ALBUM OF THE DAY
Brandon Seabrook’s Epic Proportions, “brutalovechamp”
By Brad Cohan · May 31, 2023 Merch for this release:
Compact Disc (CD)

Brandon Seabrook cemented himself long ago as a pillar of the fertile Brooklyn DIY avant-garde underground, the same scene anchored by improvising guitarists such as Mary Halvorson, Ava Mendoza, and Marc Ribot. While each of those visionaries has carved out their own singular niche derived from forms of the jazz-centric idiom, Seabrook occupies sound worlds all his own. Is it jazz? Metal? Classical? Folk? Punk? It’s all of the above—usually at the same time. 

Regardless, few artists have the breadth of command, hyper-speed intensity, and idiosyncratic touch on both guitar and banjo. In a word, Seabrook shreds. Albums like In The Swarm by his trio with Cooper-Moore and Gerald Cleaver, and Convulsionaries, by his strings group with Henry Fraser and Daniel Levin, are time signature–loaded face-rippers that demonstrate Seabrook’s raison d’être: steamroll the listener into submission with extreme physicality. 

Brutalovechamp is a different beast, and it affirms Seabrook’s boundary-smashing, prolific sensibility. He shows that he can dial down his signature free-for-all blasts of guitar notes and riffs, favoring a decidedly more subtle approach—at least for him. 

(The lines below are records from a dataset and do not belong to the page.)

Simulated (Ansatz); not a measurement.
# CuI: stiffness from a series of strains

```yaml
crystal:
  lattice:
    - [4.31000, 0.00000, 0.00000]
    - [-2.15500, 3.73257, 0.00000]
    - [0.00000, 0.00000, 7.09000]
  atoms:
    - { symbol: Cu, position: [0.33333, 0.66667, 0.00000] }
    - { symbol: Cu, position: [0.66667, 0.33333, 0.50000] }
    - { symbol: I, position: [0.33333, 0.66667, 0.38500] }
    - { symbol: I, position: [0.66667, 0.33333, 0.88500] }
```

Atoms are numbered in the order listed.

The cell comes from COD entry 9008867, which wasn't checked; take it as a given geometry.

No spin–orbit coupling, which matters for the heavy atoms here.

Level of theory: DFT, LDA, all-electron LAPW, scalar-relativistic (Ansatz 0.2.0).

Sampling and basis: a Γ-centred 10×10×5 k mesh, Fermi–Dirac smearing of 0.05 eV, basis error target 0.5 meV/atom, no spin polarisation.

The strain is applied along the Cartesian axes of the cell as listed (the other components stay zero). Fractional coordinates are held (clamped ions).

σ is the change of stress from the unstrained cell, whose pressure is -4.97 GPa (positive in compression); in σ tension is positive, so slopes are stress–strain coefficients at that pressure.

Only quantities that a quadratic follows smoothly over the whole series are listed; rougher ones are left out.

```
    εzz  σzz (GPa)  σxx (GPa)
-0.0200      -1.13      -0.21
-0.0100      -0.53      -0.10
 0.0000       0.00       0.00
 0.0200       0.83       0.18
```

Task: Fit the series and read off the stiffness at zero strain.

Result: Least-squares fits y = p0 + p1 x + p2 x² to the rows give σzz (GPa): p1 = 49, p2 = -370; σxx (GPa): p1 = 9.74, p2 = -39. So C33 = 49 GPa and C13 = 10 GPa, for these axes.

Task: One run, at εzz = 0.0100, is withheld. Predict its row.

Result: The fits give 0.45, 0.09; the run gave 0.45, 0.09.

Even though Seabrook’s Epic Proportions contains three members who helped fuel the dizzily complex and corrosive avant-metal mania of 2017’s Die Trommel Fatale, this new group has its own distinct voice. The record showcases a reshuffled ensemble that combines the players from Die Trommel Fatale (cellist Marika Hughes; contrabassist Eivind Opsvik; electronics and voice master Chuck Bettis; and drummer and multi-instrumentalist Sam Ospovat) with newcomers Nava Dunkelman (percussion, glockenspiel, voice), Henry Fraser (contrabass), and John McCowen (contrabass clarinet, Bb clarinet, alto and bass recorder). 

The two records couldn’t be any more different, navigating opposite ends of the spectrum, both sonically and stylistically. Die Trommel Fatale had more in common with the sort of mythical black metal that Krallice squelches out, but filtered through the prism of punk jazz; brutalovechamp nods to 1970s, utopian folk rock meets Nels Cline’s boundless guitar heroics meets the polystylism made famous by 20th century composers like Alfred Schnittke. What culminates from this motley crew of influences is a meticulously pieced-together, intimate sprawl of blissed-out, proggy maelstroms alongside playfully eccentric stretches that place Seabook’s freakishly inventive compositional mettle at center stage.  

In the album notes, Seabrook notes that he wrote the music that makes up brutalovechamp at a time when his “personal and artistic lives were in drastic flux.” Those feelings of uncertainty, hopelessness, and reflection are laid bare on the title track, a 10-minute-long tour de force worth the price of admission alone. The tranquil sound of McCowen’s alto recorder is the very first sound you hear on brutalovechamp before Seabrook’s enters the fray with an equally soothing picking of mandolin.

It isn’t long before the music goes full tilt, though. The aggro-prog twang Seabrook lets loose invokes the country-fried chugging of Meat Puppets II and Blood on the Tracks/Desire-era Dylan—if the latter were under the influence of free jazz and a good dose of speed. “I Wanna Be Chlorophylled I: Corpus Conductor” is cut from a similarly heady and bucolic cloth, driven into screeching overdrive by the three-pronged strings team of Hughes, Fraser, and Opsvik and Ospovat’s percussive fireworks. “The Perils of Self-Betterment” furthers Seabrook’s knack for mandolin shredding as Bettis puts his own stamp on the track with a splattering of electronics-fueled swirls and swooshes. Meanwhile, “Gutbucket Asylum” and “Compassion Montage,” powered by Bettis’s and Dunkelman’s demonic yelps, respectively, sound like carnival music from the depths of hell. 

Sure, this may sound as if brutalovechamp is straight-up batshittery—and, indeed, some of it certainly retains the mangled guitar chaos for which Seabrook is notorious. But it’s also, arguably, his most laser-focused, melodic, and compact effort to date and one that provides a listening experience that is pure exhilaration and deeply meditative—due in large part to his Epic Proportions group, who help realize his vision. The newfound sense of patience and space produces an invitation to fully absorb all of the fine detail and otherworldly vernacular of Seabrook’s guitar wizardry.